Root litter quality drives the dynamic of native mineral-associated organic carbon in a temperate agricultural soil.

BACKGROUND AND AIMS: Understanding the fate and residence time of organic matter added to soils, and its effect on native soil organic carbon (SOC) mineralisation is key for developing efficient SOC sequestration strategies. Here, the effect of litter quality, particularly the carbon-to-nitrogen (C:N) ratio, on the dynamics of particulate (POC) and mineral-associated organic carbon (MAOC) were studied.

METHODS: In a two-year incubation experiment, root litter samples of the C4-grass Miscanthus with four different C:N ratios ranging from 50 to 124 were added to a loamy agricultural topsoil. In an additional treatment, ammonium nitrate was added to the C:N 124 litter to match the C:N 50 litter input ratio. Soils were size-fractionated after 6, 12 and 24 months and δ13 C was measured to determine the proportion of new and native POC and MAOC. Litter quality was further assessed by mid-infrared spectroscopy and compound peak analysis.

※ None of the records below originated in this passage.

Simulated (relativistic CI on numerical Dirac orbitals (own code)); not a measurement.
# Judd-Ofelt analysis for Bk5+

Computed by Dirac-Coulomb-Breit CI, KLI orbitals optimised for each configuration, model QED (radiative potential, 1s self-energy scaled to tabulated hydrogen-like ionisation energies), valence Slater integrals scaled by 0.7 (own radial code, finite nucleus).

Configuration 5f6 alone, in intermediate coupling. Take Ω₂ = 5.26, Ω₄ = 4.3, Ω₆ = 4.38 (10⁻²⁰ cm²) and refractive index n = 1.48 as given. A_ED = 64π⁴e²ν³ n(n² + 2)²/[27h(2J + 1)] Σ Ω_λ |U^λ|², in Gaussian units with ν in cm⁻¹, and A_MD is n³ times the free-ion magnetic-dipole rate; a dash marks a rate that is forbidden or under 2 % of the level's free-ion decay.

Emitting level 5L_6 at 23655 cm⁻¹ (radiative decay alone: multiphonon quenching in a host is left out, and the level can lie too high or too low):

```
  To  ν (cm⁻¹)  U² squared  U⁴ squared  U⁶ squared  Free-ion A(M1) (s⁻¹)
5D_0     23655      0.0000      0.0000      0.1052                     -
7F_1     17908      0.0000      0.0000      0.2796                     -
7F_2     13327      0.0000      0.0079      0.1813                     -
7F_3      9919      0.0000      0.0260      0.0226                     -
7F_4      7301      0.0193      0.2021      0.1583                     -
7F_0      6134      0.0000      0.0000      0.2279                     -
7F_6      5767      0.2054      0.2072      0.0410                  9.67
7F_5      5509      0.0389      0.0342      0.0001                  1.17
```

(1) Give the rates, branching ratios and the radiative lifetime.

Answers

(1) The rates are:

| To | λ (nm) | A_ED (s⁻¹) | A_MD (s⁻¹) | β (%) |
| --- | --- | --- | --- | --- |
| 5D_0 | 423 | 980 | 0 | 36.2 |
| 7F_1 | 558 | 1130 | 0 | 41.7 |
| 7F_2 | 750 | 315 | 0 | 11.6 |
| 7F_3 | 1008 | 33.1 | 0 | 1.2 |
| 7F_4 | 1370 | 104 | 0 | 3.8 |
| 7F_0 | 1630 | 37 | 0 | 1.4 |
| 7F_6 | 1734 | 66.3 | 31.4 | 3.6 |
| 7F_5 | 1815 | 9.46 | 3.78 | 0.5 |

RESULTS: Litter quality strongly affected SOC dynamics, with total SOC losses of 42.5 ± 3.0% in the C:N 50 treatment and 48.9 ± 3.0% in the C:N 124 treatment after 24 months. Largest treatment effects occurred in mineralisation of native MAOC, which was strongly primed by litter addition. The N amendment in the C:N 124 treatment did not alleviate this potential N mining flux.

CONCLUSION: Litter quality plays a major role in overall SOC dynamics, and priming for N mining from the MAOC pool could be a dominant mechanism. However, adding N did not compensate for poor litter quality, highlighting the role of litter quality beyond stoichiometric imbalances.